07 Arrays and Slices

07 Arrays and Slices #

Starting from this article, we officially enter Module 2 of the course. Before this, we have discussed a lot about the fundamentals of Go language and programming, and I believe you already have a good understanding of Go language development environment configuration, writing common source code files, and various concepts and programming techniques related to entities (especially variables) such as type inference, variable redeclaration, redeclared variables, type assertion, type conversion, alias types, and underlying types.

These are all important parts of what I consider to be the fundamentals of Go language programming, and they also serve as the cornerstone for the following articles. If you feel a bit overwhelmed in the learning process ahead, it may be because your fundamentals are not solid enough, so you can go back and review them again.

In this article, we will mainly discuss the array and slice types in Go language. Arrays and slices can sometimes confuse beginners.

The common point between them is that they both belong to collection types and their values can be used to store values (or elements) of a certain type.

However, the most important difference between them is: the length of an array (referred to as an array for simplicity) is fixed, while the length of a slice (referred to as a slice for simplicity) is variable.

The length of an array must be specified when it is declared and cannot be changed afterwards. It can be said that the length of an array is part of its type. For example, [1]string and [2]string are two different array types.

On the other hand, the type literal of a slice only contains the element type, without the length. The length of a slice can automatically increase with the increase in the number of elements, but it will not decrease with the decrease in the number of elements.

Array and Slice Literals

( Array and Slice Literals)

In fact, we can think of a slice as a simple encapsulation of an array, because in the underlying data structure of each slice, it always contains an array. The array can be called the underlying array of the slice, and the slice can be seen as a reference to a certain continuous segment of the array.

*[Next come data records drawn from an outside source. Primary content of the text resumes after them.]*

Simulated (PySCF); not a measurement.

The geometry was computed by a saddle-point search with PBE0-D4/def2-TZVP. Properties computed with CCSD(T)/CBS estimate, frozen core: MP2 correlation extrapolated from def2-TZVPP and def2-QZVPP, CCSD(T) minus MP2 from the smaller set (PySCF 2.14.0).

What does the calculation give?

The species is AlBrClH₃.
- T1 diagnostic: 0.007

For this reason, the slice type in Go language belongs to reference types, and other reference types include map types, channel types, function types, etc. On the other hand, the array type in Go language belongs to value types, and other value types include basic data types and struct types.

Note that in Go language, there is no confusing “pass-by-value or pass-by-reference” problem like in Java and other programming languages. In Go language, we can determine whether it is “pass-by-value” or “pass-by-reference” just by looking at the type of the value being passed.

If the value being passed is of reference type, then it is “pass-by-reference”. If the value being passed is of value type, then it is “pass-by-value”. In terms of the cost of passing values, the cost of reference types is often much lower than that of value types.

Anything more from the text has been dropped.